Heaven vs. the Knowledge of God

Preparing the way of the Lord requires demolishing arguments and every pretension raised up against the knowledge of God, first in believers, and then in non-believers.

In the Church the commonly held goal of heaven comes short of the glory of God and has been the chief hindrance to the goal of the knowledge of God through the work of dominion.

In the Church several uncritically held epistemological assumptions prevail: literalism, fideism, intuitionism and voluntarism together hinder the knowledge of God and has been used to support salvation focused on heaven rather than eternal life in knowing God.

Four False Epistemological Assumptions

Some in the Christian community have placed immediate knowledge by intuition (the sensus divinitatis) above knowledge by reason and inference (understanding the nature of God from the things made).

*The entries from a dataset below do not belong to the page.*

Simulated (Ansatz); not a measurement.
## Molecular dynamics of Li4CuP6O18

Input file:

Some have taught voluntarism (where the will is free to act against the intellect in knowingly doing evil) in place of culpable ignorance (arising from not seeking and not understanding and where knowing the truth sets a person free).

Some have taught that faith is above and at times against reason, in place of identifying faith with understanding, which grows as understanding grows.

Some have taught the Principle of Literalism in which one word is said to have one meaning, in place of the Principle of Clarity that understands the less basic (word) in the context of more basic principles.

Hope in Repentance

We are to take thoughts captive that are raised up against the knowledge of God. These faulty assumptions, and other arguments that are raised up against the knowledge of God, will soon be addressed more fully in subsequent papers.

While all have sinned in not seeking and understanding, repentance must begin with the believer. When we avoid and resist repentance, the curse deepens. In repentance there is hope that the kingdom of God will come: Repent, the kingdom of Heaven is at hand.